Search code examples
regexperlawkbackslasheol

Multi platform script perl or awk


I am trying to match records in following format:

(-,username,domain1.co.uk)\
(-,username,domain2.co.uk)

either awk or perl must be used. I am using cygwin and wrote following code which works and matches both above entries:

awk 'BEGIN {musr="(-,username,[^)]+.co.uk)"} {if ($0~musr) print $0}' netgroup

But if I try to modify this regexp to be more specific the output is nothing:

1st: match record then last backslash and then match newline:

"(-,username,[^)]+.co.uk)\\$"

2nd: match new line immediatelly after record without backslash:

"(-,username,[^)]+.co.uk)$"

So I decided to rewrite script into perl, hoping that perl can deal with backslashes and end of line symbols. For this purpose I used a2p this way:

echo  'BEGIN {musr="(-,username,[^)]+.co.uk)"} {if ($0~musr) print $0}' | a2p.exe 
#!/usr/bin/perl
eval 'exec /usr/bin/perl -S $0 ${1+"$@"}'
    if $running_under_some_shell;
                        # this emulates #! processing on NIH machines.
                        # (remove #! line above if indigestible)

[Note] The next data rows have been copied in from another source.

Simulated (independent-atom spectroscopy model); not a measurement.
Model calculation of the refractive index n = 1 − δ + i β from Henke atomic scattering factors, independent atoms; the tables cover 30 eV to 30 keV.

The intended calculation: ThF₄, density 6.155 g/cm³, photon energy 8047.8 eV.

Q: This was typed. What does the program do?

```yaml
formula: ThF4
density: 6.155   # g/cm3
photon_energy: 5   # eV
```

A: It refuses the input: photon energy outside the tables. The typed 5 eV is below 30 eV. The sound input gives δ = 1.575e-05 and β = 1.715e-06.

eval '$'.$1.'$2;' while $ARGV[0] =~ /^([A-Za-z_0-9]+=)(.*)/ && shift;
                        # process any FOO=bar switches

$, = ' ';               # set output field separator
$\ = "\n";              # set output record separator

$musr = '(-,username,[^)]+.co.uk)';

while (<>) {
    chomp;      # strip record separator
    if ($_ =~ $musr) {
        print $_;
    }
}

This generated perl script also matches both entries, however if I try modify this script to more specific I get the following errors:

1st:

$musr = "(-,username,[^)]+.co.uk)\\";
Trailing \ in regex m/(-,username,[^)]+.co.uk)\/ at perlmatch.pl line 18, <> line 1.

2nd:

$musr = "(-,username,[^)]+.co.uk)$";
Final $ should be \$ or $name at perlmatch.pl line 14, within string
syntax error at perlmatch.pl line 14, near "= "(-,username,[^)]+.co.uk)$""
Execution of perlmatch.pl aborted due to compilation errors.

3rd:

$musr = "(-,username,[^)]+.co.uk)\$";
[the output is nothing]

What I am doing wrong ? My question is also pointing to fact that if somebody needs to use script on several platforms (aix, solaris, linux) than using perl should be better approach that dealing with (non)GNU utils and various (g|n)awk versions etc. Regards


Solution

  • Your problems arise from string quoting in Perl.

    $musr = "(-,username,[^)]+.co.uk)\\"; replaces \\ with a single backslash when the string is created. But you would need to pass two backslashes to the regex. So you would have to put four in when you create the string.

    $musr = "(-,username,[^)]+.co.uk)$"; tries to perform variable interpolation within the string.

    In addition, parentheses should be escaped, as John Kugelman noted.

    The solution is to use Perl's built-in delimiters for regular expressions, rather than normal quoted strings. The simple way is to put it right into your loop:

    while (<>) {
        chomp;      # strip record separator
        if ($_ =~ /\(-,username,[^)]+.co.uk\)$/) {
            print $_;
        }
    }
    

    If you do need to put the pattern into a variable first, use the special qr// operator.

    my $musr = qr/\(-,username,[^)]+.co.uk\)$/;
    while (<>) {
        chomp;      # strip record separator
        if ($_ =~ $musr) {
            print $_;
        }
    }